***In The Time Of The 1930s Cuban Revolution-Jennifer
Jones and John Garfield’s We Were
Strangers
DVD Review
From The Pen Of Frank Jackman
We Were Strangers, Jennifer Jones, John
Garfield, Columbia Pictures, 1949
The history of Cuba had been replete
with struggles against tyranny well before the boys of the Sierra Madres, you
know the Castro Brothers, beloved Che the Argentine internationalist heart of
the revolution, the lost Frank Paisa man of the cities, and all their brethren
who took down Batista in the late 1950s. Took him down almost without a fight
at the end when the masses waited in the cities and farms for the boys (and
girls, don’t forget Haydee Santamaria) to work their way to Havana town. Of
course everybody remembers, or should, the legendary 19th century
revolutionary Jose Marti, celebrated in story and song, still honored in Cuba
today and his struggle to get rid of the bloody Spanish oppressors and the
later struggle in the 1930s against the hyenas, the Machado, the hyenas who
were replaced later by the that self-same Batista. So the island of Cuba has
been no stranger to the struggle for freedom (and the Bay of Pigs-style
operations to thwart such struggles) the film under review, We Were Strangers, demonstrates in its
depiction of the fight against the hyenas in the 1930s mentioned above. Of
course this film which was released in 1949 could not have dealt with the
regime that followed, Batista’s, since this film is centered on the 1930s
struggles. That later regime necessitated the Castro boys taking up arms in the
hills after the initial defeat at Moncado.

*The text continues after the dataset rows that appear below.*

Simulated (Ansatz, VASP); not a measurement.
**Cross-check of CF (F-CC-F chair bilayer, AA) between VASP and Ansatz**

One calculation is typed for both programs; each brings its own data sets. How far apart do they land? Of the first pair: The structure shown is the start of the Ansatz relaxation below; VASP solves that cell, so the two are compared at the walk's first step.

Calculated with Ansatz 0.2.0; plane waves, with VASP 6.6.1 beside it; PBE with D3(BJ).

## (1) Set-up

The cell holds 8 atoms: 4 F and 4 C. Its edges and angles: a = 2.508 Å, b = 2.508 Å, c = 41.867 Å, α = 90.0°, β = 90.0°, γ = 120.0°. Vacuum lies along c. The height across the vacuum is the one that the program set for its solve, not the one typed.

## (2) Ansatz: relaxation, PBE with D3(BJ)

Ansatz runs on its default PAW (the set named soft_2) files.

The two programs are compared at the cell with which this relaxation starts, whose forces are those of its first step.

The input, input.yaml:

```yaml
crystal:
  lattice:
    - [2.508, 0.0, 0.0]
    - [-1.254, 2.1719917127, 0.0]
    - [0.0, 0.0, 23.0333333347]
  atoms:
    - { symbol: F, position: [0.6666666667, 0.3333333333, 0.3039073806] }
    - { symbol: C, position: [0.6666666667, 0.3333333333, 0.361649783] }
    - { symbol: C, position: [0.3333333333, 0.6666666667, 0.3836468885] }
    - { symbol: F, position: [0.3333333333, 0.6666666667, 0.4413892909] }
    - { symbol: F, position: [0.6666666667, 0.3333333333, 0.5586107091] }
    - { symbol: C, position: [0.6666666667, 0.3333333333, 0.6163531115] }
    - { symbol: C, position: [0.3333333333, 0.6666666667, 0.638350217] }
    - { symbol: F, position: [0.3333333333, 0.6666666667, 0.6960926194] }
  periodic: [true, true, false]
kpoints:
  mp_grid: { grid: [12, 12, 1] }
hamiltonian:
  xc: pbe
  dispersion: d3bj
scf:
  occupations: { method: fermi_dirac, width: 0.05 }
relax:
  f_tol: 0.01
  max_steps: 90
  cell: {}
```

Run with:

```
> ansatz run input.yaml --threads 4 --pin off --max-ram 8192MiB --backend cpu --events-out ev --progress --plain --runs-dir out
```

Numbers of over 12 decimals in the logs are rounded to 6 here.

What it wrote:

Here is the skinny. The hyenas took
over in the 1920s and ran rampart over the country and for the foreign, mainly the
United States, interests in the sugar production. (Cuba was a classic
monoculture colonial and semi-colonial country around the sugar crop, and to a
lesser extent still is). The younger generation of professionals and a
smattering of workers and peasants decided that they had had enough and as was
the norm in that day, and not just in Cuba, created underground revolutionary
organizations in order to overthrow the strongman. A familiar enough story
particularly in the 20th century.
And so the young upstarts and old
freedom-lovers created an organization and devised some ideas about how they
could overthrow the regime. But then they ran up against the problem every
revolutionary organization faces in times of serious oppression, the passivity
or resignation of the masses. The question for such organizations then becomes
what to do-wait until the masses are so oppressed they will rise on their own
or to nudge the masses into activity by an exemplary action aimed at the heart
of the regime. Well our boys, most of them, opted for not waiting, for action
now.
Of course that decision entailed making
a plan to create the biggest splash possible and to a great extent the core of
this film centers on the creation of that splash promoted by an angry young
revolutionary who had been in exile for a while (his father had fled Cuba after
some problems which caused Fenner (played by John Garfield) endless shame and a
need to bring back to his family name. The gist of the plan, seemingly
foolproof, was to kill some well-known top governmental official and then set a
massive explosion at his funeral which was sure to be attended by the president
and the major players in government. Wipe them out at one blow and set the
masses in motion for their freedom. Maybe in a cakewalk. By hook or by crook
the group that Fenner recruits to do the preparation and digging of a tunnel
underneath the graveside complete their work under tremendous pressure. The
target (a Senate President) is duly killed and… Well, and the guy in NOT to be
buried where he was supposed to be. Scratch Plan A, plan B is to get Fenner out
of the country but he is subject to a wide scale manhunt and is finally
cornered and killed after a heroic individual struggle not to be taken alive.
Shortly thereafter the freedom forces do overthrow the hyenas and set up the
next level of struggle in Cuban history.
Oh yeah, this is a Hollywood production
after all, a 1940s production and there naturally has to be some romantic
interest to keep the action from being too tedious. So enter China (played by
Jennifer Jones), the sister of a fallen revolutionary who is intimately
involved in the plan, and gets intimately involved with Fenner (1940s
intimately film involved). That involvements shifts both their motivations
slightly as they now want to struggle so that they can raise a family in
freedom, not an unworthy motive, no question. But also one where a certain
softness set in which the security forces were able to exploit in order to
corner Fenner. China was let to speak his eulogy, to write his epitaph in the
then new Cuba. Fenner died heroically
but if any cautionary tale is to be taken from this film then it is once again
that isolated revolutionary action in lieu of mass struggle is ultimately
futile. That wisdom would surely be at the top of the list.